Link Analysis and Searching with Webometric Analyst via the Bing API
Using the Bing API for direct link searches
Key points:
- Hyperlink searches are not possible in Bing and so this section refers to URL citation or title mention direct link searches.
- Weighted direct link networks of up to 22 sites can be calculated. Because of the disable host collapsing issue below, in theory it is not be possible to count how many direct links there are from site A to Site B, only whether there is at least one such link. In practice, weighted networks can also be calculated as Bing sometimes automatically disables host collapsing itself - although this may not be reliable. To construct a weighted direct link network for n sites, assuming that there are a maximum of 1000 results for each query, up to 20* (n^2-n) queries are needed. With this, the largest n such that 20 * (n^2-n) < 5000 and all the searches can be submitted within a month is 22.
- Unweighted direct link networks of up to 71 sites can be calculated. To construct a network diagram for n web sites, n^2-n searches are needed. These can be configured to return only 1 page of results. With this, the largest n such that n^2-n < 5000 and all the searches can be submitted within a month is 71.
To construct a weighted network direct link network, an unweighted or weighted direct link network for > 71 sites or a hyperlink direct link network, use SocSciBot instead. Note that SocSciBot is slower and cannot cope with large web sites.
Using the Bing API for co-inlink searches
Key points:
- Hyperlink searches are not possible in Bing and so this section refers to URL citation or title mention co-in link searches.

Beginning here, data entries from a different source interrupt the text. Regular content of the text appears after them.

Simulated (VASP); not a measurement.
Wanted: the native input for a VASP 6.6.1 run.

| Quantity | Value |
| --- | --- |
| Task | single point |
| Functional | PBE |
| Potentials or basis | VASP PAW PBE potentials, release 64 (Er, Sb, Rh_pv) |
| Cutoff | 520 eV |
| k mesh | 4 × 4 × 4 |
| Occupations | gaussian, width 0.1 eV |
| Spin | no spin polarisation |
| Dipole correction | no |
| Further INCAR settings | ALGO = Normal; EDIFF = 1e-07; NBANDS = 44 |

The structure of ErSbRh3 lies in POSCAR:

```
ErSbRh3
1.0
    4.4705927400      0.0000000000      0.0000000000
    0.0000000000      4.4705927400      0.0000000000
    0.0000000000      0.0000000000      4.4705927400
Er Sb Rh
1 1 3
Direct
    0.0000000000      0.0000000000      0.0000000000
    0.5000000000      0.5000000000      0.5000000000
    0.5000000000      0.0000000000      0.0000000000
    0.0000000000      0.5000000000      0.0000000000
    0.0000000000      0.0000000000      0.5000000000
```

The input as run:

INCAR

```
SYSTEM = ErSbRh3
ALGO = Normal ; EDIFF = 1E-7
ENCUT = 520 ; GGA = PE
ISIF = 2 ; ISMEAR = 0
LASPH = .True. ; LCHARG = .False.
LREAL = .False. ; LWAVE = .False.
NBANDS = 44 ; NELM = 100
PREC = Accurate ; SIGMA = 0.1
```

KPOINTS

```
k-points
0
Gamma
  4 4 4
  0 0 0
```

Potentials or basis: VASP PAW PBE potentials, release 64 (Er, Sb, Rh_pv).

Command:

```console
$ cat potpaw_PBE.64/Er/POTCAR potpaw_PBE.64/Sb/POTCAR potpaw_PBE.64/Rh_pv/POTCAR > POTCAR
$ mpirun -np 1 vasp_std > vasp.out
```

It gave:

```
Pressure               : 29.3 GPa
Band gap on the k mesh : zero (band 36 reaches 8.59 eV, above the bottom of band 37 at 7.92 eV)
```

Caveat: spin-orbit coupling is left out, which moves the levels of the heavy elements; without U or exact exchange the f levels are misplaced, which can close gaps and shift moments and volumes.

- Because of the absence of hit count estimates discussed below,
- Weighted co-inlink networks of up to 22 sites can be calculated. To construct a network diagram for n web sites, (n^2-n)/2 searches are needed. Each search may take up to 20 queries. With this, the largest n such that 20*(n^2-n)/2 < 5000 and all the searches can be submitted within a month is 22.
- Unweighted co-inlink networks of up to 100 sites can be calculated. As above but setting the maximum number of pages of results per query to 1.
To construct larger networks than above, additional queries could be bought from Bing Azure service. Note that SocSciBot cannot normally be used for co-inlink networks because the co-inlinks could originate from anywhere in the web and SocSciBot can only crawl a limited number of web sites and not the whole web.
Using the Bing API for Webometric research after July 2012
Key points:
- Each user gets a maximum of 5,000 queries per month and must sign up to get these. Since each query uses up to 20 separate searches, one per page of results, this may limit the monthly number of queries to as few as 250.
- The results are not the same as those from the main Bing web interface and there seem to be much fewer matches returned.
- Searches do not return hit count estimates and are therefore no longer useful for webometric purposes involving calculating or comparing hit counts where some of the results are likely to be over 1,000. Using level 1 query splitting, this can be extended to 2000 by trebling the number of searches, 4000 by multiplying the number of searches by 7 (level 2) and 8000 by multiplying the number of searches by 15 (level 3) but this will quickly use up the 5000 queries per month allowed. For example with level 3 query splitting then the number of queries per month could be as few as 16 (i.e., 250/15).
- It is not possible to get more than 50 results if the disable host collapsing option is selected. Hence it is no longer possible to get the number of matches for queries that have multiple matches >2) on one or more web sites. It is also no longer possible to estimate or count the number of matches that a search gets on a single web site.